Your next album, “Miles From Our Home,” has a much bigger sound and was recorded partly in London, right?

MT: Yes, we decided, “We have a decent budget for the first time ever. Let’s use the studio and get a big-time producer.” We recorded a lot of the record in Toronto and then went to Abbey Road. It was an amazing experience recording there; Abbey Road was phenomenal. Producer John Leckie taught us a lot. We were able to make a bigger-sounding record.

Despite the bigger sound of “Miles,” your style is basically always the same, and it comes through on that record as well. It’s a mellow, understated sound.

MT: That’s a characteristic of the personalities of the four of us and the way we play together. None of us are schooled musicians. We approach our instruments very uniquely: We play them the way we play them. You put four of those together, including Margo as the singer. That’s our sound. We can’t really escape it. The underlying character of the band is always there. It’s been a knock on us and also the thing people love about us. To me it’s a very positive thing. It’s very unusual for a band to have a truly unique sound, and that’s what we have.

There seem to be three main elements to the Cowboy Junkies: that mellow sound, Margo’s amazing voice and your songwriting, which is really profound. Is it draining to go so deep with your writing?

MT: In some ways it’s the opposite. Exploring those things and analyzing them and using them as a form of expression and, ultimately, hopefully of art. It’s more liberating and uplifting. My songs are a combination of observation and personal experience. Some are straightly autobiographical, and if you knew me as my siblings do in the band, you would know which ones. Usually there’s some spark of the personal, and then I use what I’ve observed and flip them that way. I create a narrative where the nugget is personal and make them more universal.

How do you go about writing? Is it by inspiration on napkins in restaurants, or is it more of a discipline?

MT: It’s more of a discipline now. My life is so busy, and I have three kids. I used to write all the time when I was younger. Now, I jot ideas down as days and weeks progress and then have to put time aside to do the writing and leave my life for a few days at a time or a period of time. It’s a real discipline — sitting down and writing and getting up the next day and going over it.

You went away to write “Miles From Our Home,” right?

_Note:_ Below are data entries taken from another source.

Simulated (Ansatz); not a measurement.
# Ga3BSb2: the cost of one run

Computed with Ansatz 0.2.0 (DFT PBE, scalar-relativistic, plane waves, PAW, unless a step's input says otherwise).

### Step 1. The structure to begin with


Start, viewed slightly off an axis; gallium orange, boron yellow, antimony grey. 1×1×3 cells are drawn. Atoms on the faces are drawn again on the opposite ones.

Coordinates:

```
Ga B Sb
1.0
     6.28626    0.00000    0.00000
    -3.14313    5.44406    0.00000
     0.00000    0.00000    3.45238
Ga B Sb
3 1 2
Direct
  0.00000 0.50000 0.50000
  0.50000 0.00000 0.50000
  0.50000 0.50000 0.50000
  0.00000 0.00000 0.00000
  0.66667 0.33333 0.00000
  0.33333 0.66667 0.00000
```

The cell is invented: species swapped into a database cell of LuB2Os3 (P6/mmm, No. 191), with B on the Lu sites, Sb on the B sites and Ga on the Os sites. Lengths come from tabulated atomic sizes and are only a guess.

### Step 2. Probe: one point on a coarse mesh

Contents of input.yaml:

MT: Yes, my wife and I rented a place north of Toronto, before kids.  She and I would go back and forth to Toronto, and the band came up every couple of weeks. I’d be writing all the time up there, and the band would come up and we’d work on songs. It was a simpler time.

One of the striking things about the band is that you’re able to write these songs for your sister to sing. Some of them are really from a woman’s perspective. How do you get inside a woman’s head and write these songs that women in your audience can relate to?

MT: Those songs start with a kernel of personal experience. I try to get to the essence of those experiences — those things [that] are universal for a man and a woman. Then I try to create a narrative from a woman’s perspective, which is obviously from observation. Some of those that are from a woman’s perspective, if I flipped the gender and changed a few things, I think they would be just as effective. The underlying emotion and theme are hopefully universal.

How many songs do you collect when making a record?

MT: It depends on the record. For “Lay It Down,” we had well over 20 songs. An album like “Meadow” [from the “Nomad” series], the only songs we had were the ones that ended up there. It depends on what we’re trying to do, or what I want the album to say.

When you’re on stage, Margo is the voice and face of the band. You’re the creative force in the band, and yet you don’t say much up there.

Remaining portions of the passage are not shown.